#Thegreatpoolpondconversion - 210502
Saturday was a bear of a day installing the 3rd and final solar panel.
A 30 minute job - turned into a 3 hour, very hot ordeal.
Why 30 min? Well the last time…
The mounting part was easy, getting it up there and positioned, impact wrenching the bolts.
It was wiring three panels together that was, well, an experience.
We could have gone with our instincts and spliced everything easily with parts we had.
We wanted to connect them in parallel using MC4 connectors to one feed instead of 3 feeds to the terminal block on the distribution panel.
It’s electrically more efficient, doesn’t create so much wasted heat at the terminal block, which, in fact, we were able to remove altogether.
So we bought a kit.
It came without instructions.
Yeah there’s a lot we don’t know about a lot of things and we are learning as we go.
But no instructions said to us, ‘it’s obvious, no big deal or they would have included instructions.’
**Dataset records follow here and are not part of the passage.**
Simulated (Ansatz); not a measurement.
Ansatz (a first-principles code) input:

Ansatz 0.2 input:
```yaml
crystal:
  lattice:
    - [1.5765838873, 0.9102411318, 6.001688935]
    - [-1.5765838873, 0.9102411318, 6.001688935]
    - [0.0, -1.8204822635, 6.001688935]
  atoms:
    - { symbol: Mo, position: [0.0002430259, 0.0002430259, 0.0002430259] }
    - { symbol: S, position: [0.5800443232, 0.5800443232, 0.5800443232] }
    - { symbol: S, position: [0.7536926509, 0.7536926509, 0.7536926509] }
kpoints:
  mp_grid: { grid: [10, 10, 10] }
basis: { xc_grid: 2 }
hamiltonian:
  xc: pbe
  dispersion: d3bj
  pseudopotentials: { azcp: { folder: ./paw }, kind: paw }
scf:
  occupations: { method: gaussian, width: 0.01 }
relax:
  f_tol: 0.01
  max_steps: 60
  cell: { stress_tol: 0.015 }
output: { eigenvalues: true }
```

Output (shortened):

Or a tool, like even Ikea does.
We didn’t get a ‘it’s not obvious so spend some time researching this’ vibe.
And it wasn’t obvious. Not hard. You just have to know. And we didn’t.
It was hot with the heat reflecting off the roof.
And we were standing/leaning up on ladders for long time - kinda uncomfortable.
We had to develop a ‘technique’ and take it apart and put it together 2 or three times.
And yeah, this is more solar than it is pond itself but you’re along for the whole ride.
Saving you most of the nonsense, we got it done and likely won’t have to do this ever again.
And it turns out we figured it out right besides.
How do we know? Well it turns out there’s dozens of youtube videos including ‘if you don’t have the right tools’, which we found the next day.
Sunday was a lot easier. No climbing, no lifting.
Our 40 bunches of hornwort plants showed up.
This is the first of possibly three batches. We’re going to give it a month and see how they do.
We wanted to weight them so they wouldnt float around.
We took 40 lava rocks out of the filter and drilled holes in them.
Then attached a loop of fishing line.
Looped it around a bunch and dropped them in.
It’s not really all that much to see.
The chute and wheel work fine. It looks like we won’t have to do any cutting or adjusting.
We did a little more tweaking on the filter discharge pipe into the chute to stop the backflow and think we got it fine tuned.
We are nearing a kind of ‘mature’ point. The look of the pond isn’t going to change much more.
We’ll finish screening in the filter this weekend.
Then it’ll mostly be adding plants and bird perches to the pond and deck, rockscaping the top shelf etc.
And a lot of fine tuning and tweaking of things that aren’t visible.
Adding another raised growing bed doesn’t count; that’s pond adjacent.
We’ve seen no new wildlife in a couple of weeks.
Two woodpeckers took up nesting in a hole in a tree in the front yard.
They’ve been here for years and it’s too far to credit that to the pond. Just the nesting is new.